With the reference to FIGS. 6 to 8, the mounted body 40 being a box-like body has a vertical insertion groove 41 at both inner side edges; the positioning assembly 50 being a U-shaped engaging member 50A has a flange 51 at a bottom surface of both ends for inserting into the insertion groove 41; the attraction plate 30 has a positioned surface 34A formed at both ends thereof for engaging with the engaging member 50A to fix the attraction plate 30 to the mounted body 40; the mounted body 40 further has side covers 43 at both ends. The mounted body 40 further has a recessed hole 45 in the middle thereof, and a spring 46 arranged between the recessed hole 45 and a bottom surface of the attraction plate 30.

In another embodiment as shown in FIGS. 9 to 12, the mounted body 40 being a box-like body has a positioning hole 34B at a both front and rear sides; the positioning assembly 50 is a countersunk bolt 50B engaging into the positioning hole 34B to fix the attraction plate 30 to the mounted body 40. The mounted body 40 further has side covers 43 at both ends, and the side covers 43 fixed by a screw 44. The mounted body 40 further has a recessed hole 45 in the middle thereof, and a spring 46 arranged between the recessed hole 45 and a bottom surface of the attraction plate 30.

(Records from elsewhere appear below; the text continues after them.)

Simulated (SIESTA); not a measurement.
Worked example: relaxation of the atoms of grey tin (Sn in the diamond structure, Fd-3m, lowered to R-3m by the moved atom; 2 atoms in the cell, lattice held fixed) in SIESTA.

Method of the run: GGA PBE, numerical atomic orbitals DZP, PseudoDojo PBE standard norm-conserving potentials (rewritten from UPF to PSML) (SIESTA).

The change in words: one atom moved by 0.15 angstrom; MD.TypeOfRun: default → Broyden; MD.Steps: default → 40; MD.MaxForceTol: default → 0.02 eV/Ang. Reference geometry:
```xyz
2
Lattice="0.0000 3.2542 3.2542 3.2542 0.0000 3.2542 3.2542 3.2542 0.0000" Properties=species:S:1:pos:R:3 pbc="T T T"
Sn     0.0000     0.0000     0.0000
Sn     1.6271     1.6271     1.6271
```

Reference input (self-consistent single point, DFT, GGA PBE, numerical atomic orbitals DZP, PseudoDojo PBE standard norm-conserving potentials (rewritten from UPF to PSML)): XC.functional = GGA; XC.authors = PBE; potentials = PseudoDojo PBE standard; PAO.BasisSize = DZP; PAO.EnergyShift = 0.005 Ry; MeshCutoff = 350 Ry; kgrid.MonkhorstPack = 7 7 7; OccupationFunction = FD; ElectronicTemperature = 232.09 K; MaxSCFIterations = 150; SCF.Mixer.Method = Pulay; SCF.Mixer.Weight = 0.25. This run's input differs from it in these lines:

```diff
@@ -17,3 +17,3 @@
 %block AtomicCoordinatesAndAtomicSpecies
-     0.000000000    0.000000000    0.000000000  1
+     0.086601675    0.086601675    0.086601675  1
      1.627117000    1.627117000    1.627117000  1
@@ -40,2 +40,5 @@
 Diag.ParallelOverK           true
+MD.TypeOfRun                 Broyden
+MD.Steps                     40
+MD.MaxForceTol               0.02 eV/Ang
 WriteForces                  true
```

To test and verify the effectiveness of the present invention, the inventor uses the attraction plate of 185 mm×38 mm×15 mm to conduct the tensile test. The following table shows the attraction plate after being energized of 500 mA current, and 12V voltage.

			Tensile	Increased rate
		Tensile position	value	of tensile
No.	Attraction surface	of attraction plate	(pound)	value
1	NO concave-arc	Middle	About 502	—
	surface
2	NO concave-arc	Both ends	About 400	↓
	surface
3	concave-arc	Both ends	About 440	↓
	surface (d):
	0.02 mm
4	concave-arc	Both ends	About 490	↓
	surface (d):
	0.04 mm
5	concave-arc	Both ends	About 556	10.76% ↑
	surface (d):
	0.06 mm
6	concave-arc	Both ends	About 625	24.50% ↑
	surface (d):
	0.09 mm
7	concave-arc	Both ends	About 682	35.86% ↑
	surface (d):
	0.12 mm
8	concave-arc	Both ends	About 730	45.42% ↑
	surface (d):
	0.15 mm
9	concave-arc	Both ends	About 750	49.40% ↑
	surface (d):
	0.18 mm
10	concave-arc	Both ends	About 680	35.46% ↑
	surface (d):
	0.21 mm
11	concave-arc	Both ends	About 590	17.53% ↑
	surface (d):
	0.23 mm
12	concave-arc	Both ends	About 555	10.56% ↑
	surface (d):
	0.26 mm
13	concave-arc	Both ends	About 500	—
	surface (d):
	0.28 mm

From the above test values, if the tensile position of attraction plate is in the middle without the arc surface in the middle, the tensile value is about 502 pounds. If the tensile position of attraction plate is at both ends without the arc surface in the middle, the tensile value is declined to 400 pounds. If the tensile position of attraction plate is at both ends with the concave-arc surface, there is no effect while the depth d of the concave-arc surface is within 0.06 mm; however, the tensile value is significantly increased between 0.06 mm to 0.26 mm. FIG. 15 is a curve diagram drew according to the present test, showing that the depth d of the concave-arc surface between 0.12 mm to 0.21 mm has the best tensile value. When the depth is over 0.26 mm, the curved internal stress will be too large to offset the attraction force of the electric magnet 20, decreasing the tensile force and forming an invalid area. Therefore,

The above test value uses the attraction plate of 185 mm×38 mm×15 mm; however, normal size of the attraction plate mostly has length from 180 to 200 mm, and thickness from 11 to 16 mm. Therefore, different attraction plate has different tensile value after test, but the corresponding increased rate of tensile value and the curve tendency diagram basically has little different. Thus, the tensile force at both ends, and the concave-arc surface 33 in the middle are indispensable, having a complementary effect. Under the same current, the tensile value of the electromagnetic doorlock is increased at least 10% to save energy and enhance the security access control.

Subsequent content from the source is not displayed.